As 2014 approached with little to no sign of rain, weather watchers prepared to declare 2013 California’s driest year on record. Just before that became official, a wildfire tore through Big Sur, destroying 34 homes.
What’s being called the Pfeiffer Fire ignited around midnight on Dec. 15 and burned for five days before being contained. Andrew Madsen, spokesperson for the Los Padres National Forest office, said 917 total acres burned, the majority of which were privately owned. The fire started in the Los Padres National Forest, and as of press time the cause hadn’t been determined.
Fires aren’t uncommon in Big Sur—where steep terrain and limited road access make firefighting a challenge—but most burn east of Highway 1 in sparsely inhabited lands. The Pfeiffer Fire, however, burned entirely west of Highway 1, in the area smattered with homes between the road and the ocean. Dry conditions and warm winds didn’t help. Along some ridgelines, where the fire was able to quickly climb steep grades, the heat was so intense that windows melted and walls exploded, he said. Big Sur Volunteer Fire Brigade Chief Martha Karsten’s home was among the 34 lost. Regardless, Karsten kept on the job.
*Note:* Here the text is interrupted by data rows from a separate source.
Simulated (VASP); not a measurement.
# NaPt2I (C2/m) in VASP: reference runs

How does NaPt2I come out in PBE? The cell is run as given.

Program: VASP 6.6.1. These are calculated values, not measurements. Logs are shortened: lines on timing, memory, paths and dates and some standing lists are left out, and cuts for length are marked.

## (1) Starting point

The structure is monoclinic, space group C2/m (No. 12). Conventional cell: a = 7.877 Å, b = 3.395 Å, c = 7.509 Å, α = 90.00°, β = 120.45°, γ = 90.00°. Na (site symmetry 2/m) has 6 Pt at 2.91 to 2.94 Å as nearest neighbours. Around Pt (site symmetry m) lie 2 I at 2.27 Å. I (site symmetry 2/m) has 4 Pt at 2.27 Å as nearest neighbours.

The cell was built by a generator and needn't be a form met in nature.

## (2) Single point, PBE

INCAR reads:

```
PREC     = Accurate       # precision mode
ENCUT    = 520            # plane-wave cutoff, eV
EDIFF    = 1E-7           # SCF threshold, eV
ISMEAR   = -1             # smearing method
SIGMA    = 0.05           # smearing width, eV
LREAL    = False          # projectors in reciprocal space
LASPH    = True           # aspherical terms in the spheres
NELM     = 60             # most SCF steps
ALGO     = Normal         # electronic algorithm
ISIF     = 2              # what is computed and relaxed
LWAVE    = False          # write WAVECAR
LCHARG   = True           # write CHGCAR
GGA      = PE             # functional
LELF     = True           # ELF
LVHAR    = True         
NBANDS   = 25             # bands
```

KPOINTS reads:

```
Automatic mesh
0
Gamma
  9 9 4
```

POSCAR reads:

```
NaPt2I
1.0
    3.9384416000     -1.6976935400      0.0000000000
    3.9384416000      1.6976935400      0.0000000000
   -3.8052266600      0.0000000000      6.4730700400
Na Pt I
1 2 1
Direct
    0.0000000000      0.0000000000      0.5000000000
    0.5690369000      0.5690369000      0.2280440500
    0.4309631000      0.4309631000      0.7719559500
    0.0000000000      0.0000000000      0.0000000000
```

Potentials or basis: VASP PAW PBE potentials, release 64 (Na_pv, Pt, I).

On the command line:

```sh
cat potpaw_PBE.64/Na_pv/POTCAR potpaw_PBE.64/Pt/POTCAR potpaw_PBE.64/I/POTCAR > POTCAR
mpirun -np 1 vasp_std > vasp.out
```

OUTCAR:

“Obviously that was a huge weight on her shoulders. We were all impressed with her leadership skills,” Madsen said. “She didn’t go home to deal with her own loss; she was right back out leading the team.”
For San Luis Obispo County, 2013 is the driest year since records began in 1870. Multiple federal agencies have classified all of SLO County, and most of Monterey County, Santa Barbara County, and the Central Valley, to be in “extreme drought.”